Bug 1306121

Summary: Clone of sparse disk on nfs storage domain is extremely slow
Product: Red Hat Enterprise Linux 7 Reporter: Marina Kalinin <mkalinin>
Component: qemu-kvm-rhevAssignee: Ademar Reis <areis>
Status: CLOSED DUPLICATE QA Contact: Virtualization Bugs <virt-bugs>
Severity: high Docs Contact:
Priority: high    
Version: 7.2CC: amureini, bazulay, chayang, gklein, huding, juzhang, jwoods, knoel, kwolf, lsurette, mkalinin, pzhukov, tnisan, virt-maint, ycui, yeylon, ykaul
Target Milestone: pre-dev-freeze   
Target Release: 7.3   
Hardware: Unspecified   
OS: Unspecified   
Whiteboard:
Fixed In Version: Doc Type: Bug Fix
Doc Text:
Story Points: ---
Clone Of: Environment:
Last Closed: 2016-04-14 15:35:27 UTC Type: Bug
Regression: --- Mount Type: ---
Documentation: --- CRM:
Verified Versions: Category: ---
oVirt Team: Storage RHEL 7.3 requirements from Atomic Host:
Cloudforms Team: --- Target Upstream Version:
Embargoed:

Description Marina Kalinin 2016-02-10 04:45:53 UTC
Time to clone a sparse disk on nfs storage in RHEV is extremely slow, even when the actual used file size is tiny.

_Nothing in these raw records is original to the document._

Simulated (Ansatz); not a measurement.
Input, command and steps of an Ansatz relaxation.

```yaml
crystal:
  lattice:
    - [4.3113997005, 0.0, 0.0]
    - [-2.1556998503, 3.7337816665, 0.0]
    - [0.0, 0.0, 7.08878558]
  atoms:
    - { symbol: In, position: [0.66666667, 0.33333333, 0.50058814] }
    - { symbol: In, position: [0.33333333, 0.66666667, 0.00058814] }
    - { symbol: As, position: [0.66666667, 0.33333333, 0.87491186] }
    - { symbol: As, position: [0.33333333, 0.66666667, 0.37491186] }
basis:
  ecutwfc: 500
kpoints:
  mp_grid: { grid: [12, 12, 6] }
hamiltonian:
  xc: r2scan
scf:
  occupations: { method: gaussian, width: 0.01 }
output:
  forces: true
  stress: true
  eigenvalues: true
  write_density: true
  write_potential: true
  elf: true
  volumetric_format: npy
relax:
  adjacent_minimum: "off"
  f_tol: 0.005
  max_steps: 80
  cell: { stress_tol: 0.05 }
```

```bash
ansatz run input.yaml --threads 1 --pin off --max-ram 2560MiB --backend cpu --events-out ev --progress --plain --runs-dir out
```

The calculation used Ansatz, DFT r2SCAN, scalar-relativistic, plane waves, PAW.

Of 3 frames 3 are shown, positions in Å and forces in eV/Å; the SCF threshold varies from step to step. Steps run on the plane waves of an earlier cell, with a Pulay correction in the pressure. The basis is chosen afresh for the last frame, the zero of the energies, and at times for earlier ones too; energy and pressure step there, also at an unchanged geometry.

Version-Release number of selected component (if applicable):
3.5.7
vdsm-4.16.32-1
qemu-kvm-rhev-2.1.2-23.el7_1.8.x86_64

How reproducible:
Always.

Steps to Reproduce:
1. Create a VM with a big, 1TB disk on NFS storage domain. Disk type - thin provisioned.
2. Clone the VM (I do not see it is an option, but if it is there, it should clone to the same nfs storage domain).
3. Wait..

Actual results:
It takes about 3 hours to complete cloning 1TB disk. On customer site it was 30TB and it took more then 24H.

Expected results:
Since the thin provision disk does not contain much information, if any, the clone operation should be very quick.


Additional info:
VDSM is using qemu-img convert to perform the clone.
There is a very similar bug, only about copying to export domain, that was closed, cause could not reproduce: 
https://bugzilla.redhat.com/show_bug.cgi?id=1132219

If I try creating a sparse file of the same size myself and copying it using qemu-img convert, it takes less then a second. And this is how we tried reproduced this bug#1132219 as well. However, when I run the exact RHEV command, it is painfully slow. So probably there is something to do with how RHEV copies it. Maybe over nfs?? Rather then I just copy it here in the same directory? Note how the paths are different on RHEV command.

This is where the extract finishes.